Ultimately companies become compliant with SOC 2 for one reason: Sales. It's the one department that wants it and the one department that plays no role in it.

One of the advantages of SOC 2 in my opinion is that it helps companies tell a narrative to their clients about how they operate. I understand your perspective of directly telling your customers how you are operating, and this might work for a lot of them, but some others will want to see it in the report. It also works to your advantage to only send one document at first rather than too many, because too many can open to many questions which will also slow down the sales process.

At the end of the day, since you have gone through the process once and will have to keep doing it for a while with the type II, I'd suggest keeping in touch with your sales team. Ask them what kind of questions they constantly get during calls with prospects. A lot of time it is very valuable to add controls around those questions. Anything you can do to reduce the procurement time leads to more sales, more business, and less engineering time spent answering security questionnaires that have become unbearable.

Unfortunately, there isn't a single standard that answers all questions that your sales team can provide, which is why I think SOC 2's flexibility is pretty awesome at helping close deals. The framework doesn't tell you what to do, but rather asks you how you address risks, which gives you a ton of flexibility.

Some companies can get away with very little and still flourish, others will need much stronger controls to satisfy their customers, and that's what it comes down to.

I've never considered SOC 2 as a way to ensure anything, but rather to educate the reader about how you are operating and have an accredited firm validate that you are indeed doing those things (to an extent with population & samples).

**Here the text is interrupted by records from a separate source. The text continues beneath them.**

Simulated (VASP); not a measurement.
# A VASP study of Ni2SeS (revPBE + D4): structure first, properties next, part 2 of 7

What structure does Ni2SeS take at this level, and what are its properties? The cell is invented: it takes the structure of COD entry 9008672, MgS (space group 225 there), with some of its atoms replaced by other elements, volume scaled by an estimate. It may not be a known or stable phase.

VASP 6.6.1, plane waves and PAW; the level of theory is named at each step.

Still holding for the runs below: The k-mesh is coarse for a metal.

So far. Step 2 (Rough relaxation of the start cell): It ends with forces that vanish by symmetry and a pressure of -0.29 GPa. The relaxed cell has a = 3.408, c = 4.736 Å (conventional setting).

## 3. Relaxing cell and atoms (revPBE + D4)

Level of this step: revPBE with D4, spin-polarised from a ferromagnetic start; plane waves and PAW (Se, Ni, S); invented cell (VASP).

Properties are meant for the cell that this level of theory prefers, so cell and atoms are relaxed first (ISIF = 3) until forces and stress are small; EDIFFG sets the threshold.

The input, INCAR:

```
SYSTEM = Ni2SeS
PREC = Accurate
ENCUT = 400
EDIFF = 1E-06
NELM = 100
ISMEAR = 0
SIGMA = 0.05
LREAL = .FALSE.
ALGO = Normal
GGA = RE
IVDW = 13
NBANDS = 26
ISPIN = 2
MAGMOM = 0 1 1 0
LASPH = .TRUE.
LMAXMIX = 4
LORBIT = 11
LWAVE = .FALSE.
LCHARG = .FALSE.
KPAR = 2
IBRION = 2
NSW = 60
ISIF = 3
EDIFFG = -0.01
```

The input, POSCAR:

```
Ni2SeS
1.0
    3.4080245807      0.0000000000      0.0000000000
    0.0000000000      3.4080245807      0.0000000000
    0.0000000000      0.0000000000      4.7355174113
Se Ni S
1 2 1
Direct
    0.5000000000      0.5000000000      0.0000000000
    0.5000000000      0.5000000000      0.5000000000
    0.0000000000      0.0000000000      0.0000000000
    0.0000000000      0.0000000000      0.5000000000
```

There are many ways to describe the steps that you take to ensure that you are building secure software, and I think you should get the credit for it, by having those important controls in your report, and help you stand out from the competition.



I do not in fact think we would benefit by having everything we want to say about our security mediated through AICPA auditors, even the excellent ones we work with. We'll write our own security documentation for prospects that care about how our security engineering works as well as whether we're SOC2-certified.

Bear in mind you're talking to someone who had a non-ironic debate about whether we oughtn't just do repeated Type I audits, year after year.